Hundreds turn out for MLK Day march, remarks by member of Little Rock Nine

Video by Hannah Tran

About 1,500 members of the Colorado State University and Fort Collins community gathered to remember and recommit to the dream of Dr. Martin Luther King, Jr. on Jan. 17 at the annual MLK Day march and celebration.

They also heard from keynote speaker Carlotta Walls LaNier, the youngest member of the “Little Rock Nine,” whom Arkansas Gov. Orval Faubus prevented from enrolling in racially segregated Little Rock Central High School in 1957 until an intervention by President Dwight Eisenhower.

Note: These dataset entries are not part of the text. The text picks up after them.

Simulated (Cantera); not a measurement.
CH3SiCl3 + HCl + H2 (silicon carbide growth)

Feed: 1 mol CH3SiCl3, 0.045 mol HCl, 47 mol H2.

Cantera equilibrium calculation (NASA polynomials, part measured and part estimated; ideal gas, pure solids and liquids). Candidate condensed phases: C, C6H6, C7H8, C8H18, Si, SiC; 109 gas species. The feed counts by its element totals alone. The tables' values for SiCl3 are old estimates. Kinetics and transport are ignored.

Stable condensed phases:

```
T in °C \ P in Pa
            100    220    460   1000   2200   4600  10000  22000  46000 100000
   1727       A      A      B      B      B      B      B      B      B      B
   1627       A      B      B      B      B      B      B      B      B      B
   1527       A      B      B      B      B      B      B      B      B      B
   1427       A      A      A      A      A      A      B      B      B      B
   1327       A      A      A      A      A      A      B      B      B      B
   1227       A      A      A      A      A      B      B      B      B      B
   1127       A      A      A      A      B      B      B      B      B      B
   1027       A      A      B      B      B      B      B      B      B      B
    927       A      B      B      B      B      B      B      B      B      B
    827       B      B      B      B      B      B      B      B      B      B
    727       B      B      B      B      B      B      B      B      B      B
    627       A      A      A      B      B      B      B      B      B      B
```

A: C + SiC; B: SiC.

After opening remarks by Claudia Menéndez, chief diversity, equity and inclusion officer for the City of Fort Collins, marchers took a route to the CSU campus that led them past homes where some of the community’s first African Americans lived. The march ended at the Lory Student Center ballrooms, where about 600 people attended LaNier’s speech and spoken-word performances, songs and dance. Leaders from CSU, the City of Fort Collins, the Poudre School District and Front Range Community College offered welcome remarks.

Photos by Joe Mendoza/CSU Photography


‘Sacrificed his life’

LaNier spoke about King’s legacy before recounting the time that she met him.

“Today we recognize a man who is remembered for his commitment to civil rights, human rights, voting rights, fair wages, access to health care and the dignity of work,” she said. “He answered the call to serve humanity, and he sacrificed his life for our democracy. Because he did so, and because so many other dedicated servants before and after him also answered the call, we’re able to live in this land of the free.”

When the Little Rock Nine were invited to meet with King, he was only 28 and had not yet become famous for his civil rights work. LaNier described him as “just a man” who was “sitting around a card table eating barbecue and drinking beer.”


Important reminder

She said that while some people don’t like it when she describes him that way, it’s an important memory because it reminds us that “he was like us: a son, a father, a husband, a sibling, a friend, a human being with faults and weaknesses, and a man who knew how to enjoy a good piece of barbecue.”

LaNier explained it’s a reminder that we all, like King, have gifts and talents that can be used to create change.

“Dr. King was not superhuman, he was just a man who put his gifts to work for the good of mankind,” she said, adding that if King were alive today, he’d remind us that “we all have gifts to share and a role to play in creating the kind of society we desire. He would remind us to examine ourselves and ask what we are doing to make a difference.”